R.E.M.: Adult contemporary pop for the ex-college 
    rocker with a wife, two kids and a mortgage.
R.E.M.: Adult contemporary pop for the ex-college rocker with a wife, two kids and a mortgage.


The second album of R.E.M.'s Third Phase (end of First Phase: Document; end of Second Phase: departure of drummer Bill Berry) is not much different, and certainly no better, than the first, 1999's Up, which should have been titled Down. It offers more of the same: pet sounds drenched in orchestrations, Michael Stipe wrapped in despair, Pete Buck tangled in his guitar strings. It's of a piece, once more: No radio-friendly singles here, save for "Imitation of Life," which sounds to these ears like that Alan Parsons projectile "Eye in the Sky." The rest offers R.E.M. as background music, pretty sonic wallpaper that brightens up any room until it's made audible; then, you might wonder just where you put that copy of Reckoning. Little surprise, though, that Reveal's been greeted with open arms and open legs by the rock-crit masses: It's gorgeous enough to sound deep, even if the lyrics are among the most shallow and indecipherable ever penned on a napkin by a harried, hurried Stipe ("The dragonflies are busy buzzing me/Seahorses if we were in the sea"). Reveal is the sound of grown men making grown-up music -- adult-contemporary pop for the ex-college-rocker with a wife, two kids and a mortgage. This is the album you play when you want to feel grown-up; it renders the back catalogue, Chronic Town through Out of Time, a nostalgic soundtrack, at least for those of us who came of age to this band's fables of art-rock reconstruction.

A publicist recently told me that "quiet is the new loud" (yes, and heroin is the new golf), and there's probably no better marketing slogan for the brand of orchestral pop burbling out of radio's earshot; Brian Wilson could buy himself a shitload of sandboxes, if someone tallied up the lost revenue made off the swiping taking place all around him. Last time out, Stipe was at his most beautiful ripping off Wilson; this time out, he and the boys are batting around a "Beachball" and trying to "Beat a Drum," all the while admitting "I've Been High" -- three Pet Sounds lifts instead of just one, for good measure. But to nick a man's sound without stealing his vision is a pale homage, and too much of Reveal reveals, well, nothing at all; the most Stipe can promise his true love this time around is that he's "gonna be a star," which is about as vapid a declaration as one can make. And how many times can a pop star feign despair by threatening to disappear? So, do it already.

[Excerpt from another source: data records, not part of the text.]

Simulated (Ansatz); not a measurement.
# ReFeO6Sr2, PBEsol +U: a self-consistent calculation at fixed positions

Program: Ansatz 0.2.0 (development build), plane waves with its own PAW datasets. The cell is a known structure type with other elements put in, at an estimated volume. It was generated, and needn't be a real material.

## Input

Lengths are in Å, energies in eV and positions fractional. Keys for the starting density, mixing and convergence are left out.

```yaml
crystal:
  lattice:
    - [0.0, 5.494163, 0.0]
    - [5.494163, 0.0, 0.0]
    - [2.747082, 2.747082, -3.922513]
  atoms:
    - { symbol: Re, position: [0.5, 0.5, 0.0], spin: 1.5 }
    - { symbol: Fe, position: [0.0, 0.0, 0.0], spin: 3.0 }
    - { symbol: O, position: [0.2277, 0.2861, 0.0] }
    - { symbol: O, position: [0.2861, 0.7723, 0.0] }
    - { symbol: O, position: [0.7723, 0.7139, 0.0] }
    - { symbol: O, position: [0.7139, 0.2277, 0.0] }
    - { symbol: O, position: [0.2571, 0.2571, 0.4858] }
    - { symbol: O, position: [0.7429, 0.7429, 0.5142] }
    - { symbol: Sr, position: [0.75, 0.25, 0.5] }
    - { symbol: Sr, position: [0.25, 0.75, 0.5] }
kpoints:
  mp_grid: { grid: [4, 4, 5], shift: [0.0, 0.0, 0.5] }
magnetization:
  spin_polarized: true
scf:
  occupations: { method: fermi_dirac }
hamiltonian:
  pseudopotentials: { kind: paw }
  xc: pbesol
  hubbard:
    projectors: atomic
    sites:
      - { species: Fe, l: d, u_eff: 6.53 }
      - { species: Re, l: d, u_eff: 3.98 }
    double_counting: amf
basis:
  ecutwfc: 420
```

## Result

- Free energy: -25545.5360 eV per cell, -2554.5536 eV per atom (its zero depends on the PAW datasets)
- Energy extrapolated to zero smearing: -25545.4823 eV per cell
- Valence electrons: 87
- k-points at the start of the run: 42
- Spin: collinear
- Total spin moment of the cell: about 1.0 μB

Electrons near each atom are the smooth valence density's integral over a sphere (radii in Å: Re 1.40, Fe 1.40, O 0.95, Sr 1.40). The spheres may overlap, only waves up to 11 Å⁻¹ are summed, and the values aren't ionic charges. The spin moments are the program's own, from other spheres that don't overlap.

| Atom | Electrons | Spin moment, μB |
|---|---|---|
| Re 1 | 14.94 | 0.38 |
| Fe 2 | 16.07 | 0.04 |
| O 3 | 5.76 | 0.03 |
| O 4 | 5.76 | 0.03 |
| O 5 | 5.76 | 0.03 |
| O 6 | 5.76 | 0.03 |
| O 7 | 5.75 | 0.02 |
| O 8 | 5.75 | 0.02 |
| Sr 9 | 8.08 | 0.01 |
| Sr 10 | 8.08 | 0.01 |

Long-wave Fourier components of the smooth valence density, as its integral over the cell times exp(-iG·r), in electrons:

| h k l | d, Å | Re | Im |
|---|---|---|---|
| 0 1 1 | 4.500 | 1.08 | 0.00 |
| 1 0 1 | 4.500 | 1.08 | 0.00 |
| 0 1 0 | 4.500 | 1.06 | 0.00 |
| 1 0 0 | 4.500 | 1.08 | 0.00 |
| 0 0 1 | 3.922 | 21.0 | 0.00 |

If Up sauntered toward a new direction -- a return to the bedroom after so many years loitering in the overstuffed arena -- then Reveal simply stands still; like Carnie Wilson, it never breaks a sweat. It's a record you put on for a long summer nap, white noise for the true believers who insist that to grow up, one must also shut up. Yes, as crits insist, Stipe has never sounded lovelier; his voice rings now, the murmur rendered pristine and powerful. And yes, Buck's stint in Tuatara has broadened the scope of sounds; his definition of exotica no longer means simply using a mandolin instead of a guitar. But, put simply, Reveal is a bore -- a lot of beautiful nothings, sung and performed by men who once meant everything.